Why? Because it's not fun.
I think I mentioned on this blog a week ago that everyone in my family but me was sick. Well . . . that didn't last. Now almost everyone but me is well, or getting well. I got sick a week ago, and I thought I was getting better this past weekend. But last night I woke up every time my husband turned over, and every time I woke up, I was aware of how much me head ached. So when I woke up and noticed it was a bit light, I thought, I'll go downstairs and take some Advil and then come back up to bed. Then it can work while I sleep, and I'll feel better when I actually do get up.
So I went downstairs, and poured myself a glass of milk (so I wouldn't be taking it on an empty stomach) and got out the Advil and Sudefed (I was stuffy too) and then, just as I put one of the pills in my mouth, I felt a wave of nausea and got really dizzy. I remember saying, "Oh, sh--."
And then I don't remember anything until I had this weird moment when I was awake and couldn't figure out where I was, or who I was or what was going on. A minute more, and I realized I was on the kitchen floor. A minute more, and I remembered why I'd come downstairs.

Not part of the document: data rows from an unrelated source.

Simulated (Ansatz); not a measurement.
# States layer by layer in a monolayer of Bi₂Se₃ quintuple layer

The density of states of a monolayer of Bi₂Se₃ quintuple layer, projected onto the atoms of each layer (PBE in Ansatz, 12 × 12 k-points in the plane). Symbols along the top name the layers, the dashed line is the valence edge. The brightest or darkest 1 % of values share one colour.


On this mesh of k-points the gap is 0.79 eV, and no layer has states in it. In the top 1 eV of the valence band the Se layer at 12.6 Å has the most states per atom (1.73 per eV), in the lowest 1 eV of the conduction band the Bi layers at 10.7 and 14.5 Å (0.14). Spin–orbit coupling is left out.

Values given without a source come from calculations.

-and can I just say: I hate that moment when you wake up from a faint and don't know what's going on. It's scary as all get out. -
So, as I lay there, I also realized that my head hurt. And I thought, of course it does, you fainted on a tile floor. And then I realized my elbow hurt too; I must have hit it first on the way down, and to be honest, I'm grateful, otherwise I might have hurt my head worse.
And then I realized I had to get back upstairs. it took me a long time to convince myself to go though. I felt so rotten; moving was the last thing I wanted to do.
but I did. I actually crawled, because I was afraid of fainting again and because I felt so rotten. I remember stopping partway up the stairs and thinking of that part in Little House on the Prarie where Pa and Ma were so sick, there was no one to get water for the children, who were also sick. and I thought, this is awful. I won't be able to take care of anyone. what would I do if the children needed me right now? I can't even stand up.
And I guess that's why I'm blogging this, other than the fact that I'm bored, and I'm finally able to sit up (I've been lying down, trying not to move all day - and this has been complicated by the fact that I can't lie straight back, because I have a huge, painful goose-egg bump on the back of my skull). Why is it that being this sick makes me feel nothing other than guilty? It feels shameful that I should have been so sick that I fainted. I know it's not my fault, but my husband's had to stay home from work and take care of the kids while I've done nothing - nothing - all day. I can't even write or craft (I'm getting away with this right now because I'm typing by feel mostly - reading lines of text makes me feel - how else? - sick. I keep trying to read a bit then having to stop. Yay for iTunes! At least I can listen). I just feel so silly.
and that strikes me as weird. I know it's normal for humans to feel badly about their faults, ashamed of the weaknesses we indulge, ashamed of our sins - but why do we also feel ashamed of the weaknesses we can't help? why is that part of the human condition?
I don't know. but Virginia Woolf once wondered why there isn't more literature about illness and now, seeing how philosophical illness apparently makes me, I'm beginning to wonder myself. So here, Virginia, it's not literature, but here's at least a blog.
Hope all of you feel better than me.
peace of Christ to you,
Jessica Snell
p.s. someone is going to yell at me for not going to the doctor. First of all and most importantly, I can't imagine getting in a moving vehicle right now. Second, it's the flu. and it's not the first two days of it, so tamiflu or the like won't help. Three, I don't have a concussion. And so, I have nothing curable by meds. So . . . no moving vehicle for me, since it wouldn't do any good anyway.
p.p.s. I love my husband. He's been bringing me cold water and meds and soda crackers all day, while also taking care of the kids. Yay Adam!
3 comments:
Sorry you're knee-deep in suck. It sounds several steps beyond awful.
Couldn't help but take on your philosophical challenge, though. Guilt is a form of fear. Weakness is a source for fear to show up. So it makes some sense that exposed weakness might produce guilt. Guilt, however, involves someone's wrath potentially being invoked, so the interesting question I present is: whose wrath?
Oh my goodness! You poor thing! Take care of yourself. That said, it's difficult for women to do that when there are children to care for. Glad to hear you're on the mend.
Oh, Jess. I hope you feel better soon! I know you don't want to go to the doctor, but are you sure you didn't crack your skull?